ASSOCIATED PRESS/PHOTO BY CHARLES KRUPA

"I'll never vote for the Mormon guy," said my friend back in 2008, when Mitt Romney was chasing John McCain in the Republican primaries. Her first concern was that an LDS candidate and possible president would grant legitimacy to a false religion. Second, if his Mormon identity superseded his American identity, we would end up being governed indirectly from Salt Lake City.

That was then, this is now. With Mitt Romney as the presumptive Republican candidate for 2012, should we be gnashing our teeth?

I don't think so. For the first concern, a religion that's already the fourth-largest in the United States, and the fastest-growing, doesn't lack legitimacy. And for the second, the two identities don't necessarily clash. Mormonism is as American as the Second Great Awakening, that nationwide 19th-century evangelical revival that spawned dozens of home-grown sects, from Disciples to Adventists. Those revival fires burned several times through western New York, where young Joseph Smith was supposedly agonizing over which rival Protestant group to join.

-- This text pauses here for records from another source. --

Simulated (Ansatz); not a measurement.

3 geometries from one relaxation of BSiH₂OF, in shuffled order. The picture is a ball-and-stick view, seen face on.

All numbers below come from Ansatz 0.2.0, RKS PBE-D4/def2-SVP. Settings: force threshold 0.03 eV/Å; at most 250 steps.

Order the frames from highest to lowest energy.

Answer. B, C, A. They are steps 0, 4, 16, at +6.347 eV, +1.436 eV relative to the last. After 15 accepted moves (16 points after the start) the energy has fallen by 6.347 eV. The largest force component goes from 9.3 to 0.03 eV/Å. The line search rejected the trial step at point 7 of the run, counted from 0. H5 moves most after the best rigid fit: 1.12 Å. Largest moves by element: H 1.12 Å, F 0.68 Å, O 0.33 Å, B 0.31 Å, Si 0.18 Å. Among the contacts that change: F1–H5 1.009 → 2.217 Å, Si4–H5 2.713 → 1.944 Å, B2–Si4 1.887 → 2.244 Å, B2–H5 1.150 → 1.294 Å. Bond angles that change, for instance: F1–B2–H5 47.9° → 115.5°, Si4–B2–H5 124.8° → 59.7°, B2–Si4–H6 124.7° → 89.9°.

Conveniently, God Himself appeared and told him that none of the churches had it right—Smith was to become the prophet of a latter-day revelation. Divinely guided to golden plates which he was divinely aided to translate, Smith said he learned that Christ had come to the New World after his death and resurrection in Jerusalem, in order to preach his gospel to the native Americans, who happened to be descendants of the Lost Tribes of Israel.

However fanciful the story behind it, Mormonism developed into a spiritual expression of the work-hard-and-play-by-the-rules ethic that allows ordinary people to amass fortunes. As a group, Mormons outwork and outplay-by-the-rules just about every other American demographic, and their church has amassed a fortune, as have many of its adherents. Mitt Romney is an exemplary Mormon, which does not interfere with being an exemplary American.

It does interfere with being a Christian, and I understand my friend's concern. Too many Christians carelessly assume that LDS believers are true believers, even if mistaken about some of the fine points. But they're fatally mistaken about the big point, Christ Himself.

I have in my possession a booklet called "What the Mormons Think of Christ," published by the LDS church in 1976 and given to me decades ago by a pair of LDS missionaries. I was surprised to find very Christian-sounding terms in the booklet: Messiah, Creator, Mediator, Redeemer, Savior. Those stood out; what faded into the background was a sense of what Christ saved anybody from. "Adam brought temporal and spiritual death into the world. The atonement of Christ ransoms us from the effects of both temporal and spiritual death." But how? And why? The booklet is hazy on how Adam's fall came about; sin is mentioned in passing, but never defined. And grace? "Grace is simply the mercy, the love, and the condescension God has for his children, as a result of which he has ordained the plan of salvation so that they may have power to progress and become like him."

Power to progress is what America is all about. Mormonism is not at odds with America; only in America could such a faith spring up and prosper. A Mormon president is no political threat. But he could be a spiritual threat if Christians have nothing to say about LDS beliefs. Since nothing happens outside the Lord's control, better to see it as a challenge, a way for Him to sharpen us, to bring us to think more deeply and speak more boldly. Who is Jesus? Why is He called savior, and what does He save us from? The presence of a counterfeit in the public square opens opportunities to examine and expound the genuine article.

The Mormon candidate is from all appearances a decent family man, relatively conservative, with a record that may raise some eyebrows but doesn't strike fear in my heart. I will pray for God to grant him wisdom, and salvation, and be grateful: We could do worse.